In beating Virginia on Tuesday night, Minnesota secured their biggest home win since 2006. The Cavaliers are not world beaters, but they are the type of team that gave Minnesota fits all of last year. Most of Minnesota loss, especially the blow out came against tall, long, quick athletic teams such as Maryland, Illinois, Florida State and UNLV. If last night is any indication, Minnesota should be able to holds it own against every team on their schedule. They will lose some of course. At least this year though, the outcome won’t be determined solely by size and athleticism.

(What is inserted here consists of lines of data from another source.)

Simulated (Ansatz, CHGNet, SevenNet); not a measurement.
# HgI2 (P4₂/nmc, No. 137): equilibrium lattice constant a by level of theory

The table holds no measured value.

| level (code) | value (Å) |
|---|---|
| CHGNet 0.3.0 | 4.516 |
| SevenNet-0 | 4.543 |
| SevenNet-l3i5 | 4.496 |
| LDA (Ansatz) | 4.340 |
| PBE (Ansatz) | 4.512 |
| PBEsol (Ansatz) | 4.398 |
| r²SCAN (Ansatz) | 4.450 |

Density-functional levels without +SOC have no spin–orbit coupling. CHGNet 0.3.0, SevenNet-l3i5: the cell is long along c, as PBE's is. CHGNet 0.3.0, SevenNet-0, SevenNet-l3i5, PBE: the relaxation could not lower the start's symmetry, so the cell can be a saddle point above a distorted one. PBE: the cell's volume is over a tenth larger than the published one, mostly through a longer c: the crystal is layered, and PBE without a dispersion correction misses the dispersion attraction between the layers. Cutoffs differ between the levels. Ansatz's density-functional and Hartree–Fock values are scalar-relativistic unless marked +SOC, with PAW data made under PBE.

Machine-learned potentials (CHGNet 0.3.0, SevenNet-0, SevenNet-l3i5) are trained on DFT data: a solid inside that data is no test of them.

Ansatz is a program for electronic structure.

As has become their trade mark, the Gophers won with a tough and at time frenetic defense and an offense that did just enough on its own, and did wonders with the help of defense to win rather comfortably by a score of 66-56 to improve to their best start since 1976.

Suddenly Minneapolis is a college basketball town again. People watched the game on national TV, saw what they liked, and are having a hard time keeping it to themselves. We learned a lot Tuesday night. It was the Gophers first meaningful game (sorry Colorado State, your great, really, go Rams!) in front a crazy crowd on National TV, and they passed the test. The question is no longer if the Gophers are good. They are, and are definitely better than last year, but how good are they?

On Tuesday we learned the Gophers have a way to go in the rebounding department. Virginia was able to grab 40% of their offensive rebound opportunities and were able to keep Minnesota from hitting the glass. In past years, especially against athletic teams, this has been the Gophers death knell. Against Colorado State, where they barely escaped, the Rams pulled in 44% of their offensive rebounding opportunities. Last year Maryland came away with 46%, Indiana 42%, Illinois with 57%, Michigan State 47%, and Florida State 40%. The only win among these, was against Indiana, and anyone who watched that game can tell you about the importance of keeping the opponent limited to once chance. A great defense can only get you so far if the other teams keeps on shooting. On Tuesday night, Virginia was able to get the ball and get second chances with 14 offensive rebounds. Fortunately, Minnesota’s defense was able to erase the mistakes.

And how about that defense. It was solid in the half court, it was great in the press, and it was best inside. Remember those 14 offensive rebounds? A lot of teams easily could have turned those in 20 points. Had the Cavaliers done that it would be Minnesota with a disappointing loss. Despite those many second chances, Virginia came away with only 5 second chance points. With either of the twin towers in, there are no easy baskets. Think about what Sylvan Landesberg faced Tuesday. He came into the game as one of the most impressive freshman in the ACC if not the country. He left The Barn a mere mortal Freshman. Blake Hoffarber, who has sure learned to slide laterally, gave him fits most of the night, and knew when to switch. Landesberg then had to deal with Lawrence Westbrook, who is shameless about his in your face defense, or Damian Johnson, who is as long and lanky as ever. Damian Johnson had three blocks and three steals. Landesberg had one made field goal. If that is not enough, Mike Scott, who averaged a double double, only pulled in 6 rebounds to go along with his 0 points and three turnovers. Colton Iverson and Ralph Sampson completely clogged the lane, leaving Virginia with little else to do but shoot low percentage floater or even lower percentage mid-range and longer jump shots. Then again, a pair of nearly 7 foot tall player, each who already have a reputation for blocking shot can do that. Even more impressive than the half court defense was Minnesota’s press, which tore away several of the Gophers 10 steals, but also wreaked havoc with Virginia’s ability to get the ball in bounds, or if successful with that, getting across half court. Which game the offense just enough chances to succeed.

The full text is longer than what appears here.